February 7, 2016, 5:00 PM UTC
Courtesy of Nymi

The Entrepreneur Insider network is an online community where the most thoughtful and influential people in America’s startup scene contribute answers to timely questions about entrepreneurship and careers. Today’s answer to the question “What’s the best way to pitch a startup idea to investors?” is written by Karl Martin, founder and CTO of Nymi.

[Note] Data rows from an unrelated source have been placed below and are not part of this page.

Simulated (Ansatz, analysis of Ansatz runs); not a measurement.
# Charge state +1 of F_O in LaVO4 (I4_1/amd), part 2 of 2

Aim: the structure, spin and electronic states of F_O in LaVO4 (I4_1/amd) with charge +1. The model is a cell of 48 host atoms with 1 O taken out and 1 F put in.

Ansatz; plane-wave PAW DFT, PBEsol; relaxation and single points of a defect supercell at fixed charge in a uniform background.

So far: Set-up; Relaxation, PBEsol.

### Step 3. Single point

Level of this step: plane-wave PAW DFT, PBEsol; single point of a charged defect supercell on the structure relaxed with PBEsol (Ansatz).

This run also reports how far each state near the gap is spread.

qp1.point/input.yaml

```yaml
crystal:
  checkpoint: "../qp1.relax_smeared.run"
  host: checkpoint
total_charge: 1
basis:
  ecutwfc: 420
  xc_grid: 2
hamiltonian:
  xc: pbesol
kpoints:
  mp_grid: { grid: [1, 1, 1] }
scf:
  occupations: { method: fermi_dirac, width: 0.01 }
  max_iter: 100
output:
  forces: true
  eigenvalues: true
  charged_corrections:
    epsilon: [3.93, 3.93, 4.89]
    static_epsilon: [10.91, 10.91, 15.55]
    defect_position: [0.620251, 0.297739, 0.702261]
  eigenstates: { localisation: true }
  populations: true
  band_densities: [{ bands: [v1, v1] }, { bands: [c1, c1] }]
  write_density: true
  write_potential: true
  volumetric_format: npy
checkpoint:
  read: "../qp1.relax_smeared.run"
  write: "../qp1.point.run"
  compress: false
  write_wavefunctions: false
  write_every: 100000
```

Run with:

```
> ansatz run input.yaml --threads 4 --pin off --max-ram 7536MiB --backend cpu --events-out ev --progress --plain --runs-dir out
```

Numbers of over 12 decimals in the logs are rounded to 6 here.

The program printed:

As an entrepreneur, you’ll be receiving a lot of advice. One piece you’ll hear often: “Don’t run out of money.” Until your business is self-sustaining, you may find yourself in need of investor funds to pay the bills and keep the momentum going. Raising money from investors is often considered to be a basic rite of passage, but once you dive into the market, you might find yourself drowning in a mysterious world with unclear expectations. To you, your baby is a potential unicorn, but what makes a startup attractive to outside investors? It’s a complex question, but I’ll focus on some key areas that are often critical to gaining the interest of early-stage investors.

It’s first most important to understand that investors typically follow either a “theme” or a “thesis.” Theme-driven investing is motivated by a particular industry theme, such as mobile or Internet of Things. Thesis-driven investing is motivated by a particular thesis on how the future of a general industry will play out over several years. Either way, if you’re to have a chance of being attractive to a firm, you have to fit within its theme or thesis. Do your research beforehand and don’t waste time knocking on doors that won’t be a good match for your business.

See also: Why You Should Never Take an Investor to Coffee

Once you have a list of investors you want to target, you’ll likely become obsessed with getting that first meeting with each of them. It’s no secret that the highest rate of success comes from warm network introductions. The best introductions come from other founders that the firm has invested in. But even better is if you already have a contact at the firm. How do you pull this off? Get to know people at the firms before you need to raise money. Use your network to get those warm introductions when you’re not raising money so that you can form relationships without the pressure of an imminent fundraising deadline. Not only does this give you time to see if there’s a fit, but it also gives investors the time to see you accomplish the milestones you claim you will. Investors will be much more willing to invest when they’ve seen your track record firsthand.

Once you have contacts willing to take at least one meeting, how do you present your business in a way that sticks out (given that they will see hundreds or thousands in a year)? Many founders make the mistake of building a story around a series of checkboxes they think the investor will want to see satisfied, such as market size, relevance to market trends, intellectual property, etc. This produces a bland, undifferentiated picture of your business that’s unlikely to get them excited.


Instead, pick one or two significant, attractive qualities that differentiate your business and represent the vision of where you’re going. Many experienced entrepreneurs have said that an investor will invest because of one number, whether it be traction, engagement, number of patents, or something completely unique to the business. Whatever it is, pick that characteristic early and test it to see if it creates the response you expect it will. Beyond this, it’s important to ensure that there isn’t a deal-breaking characteristic (i.e., market too small, unproven team, no viable go-to-market plan). One of the most common mistakes entrepreneurs make is not being aware of venture capital math, which requires an investment to offer the potential of a significant return (e.g., 10 times or more) to be worthwhile.

After dealing with many investors and raising multiple rounds of financing, I’ve come to understand that there are typically only one or two reasons why an investor will put money in your business, but many reasons why they might say no. Sometimes it can seem like threading a needle, and the only way to truly find out whether your story will resonate with investors is to test it. Like all aspects of entrepreneurship, you should experiment aggressively, fail fast, and iterate. Don’t try to perfect your pitch before speaking to any investors. Instead, build long-term relationships that allow you to learn and grow, and you’ll find that you can gain more than just investment dollars.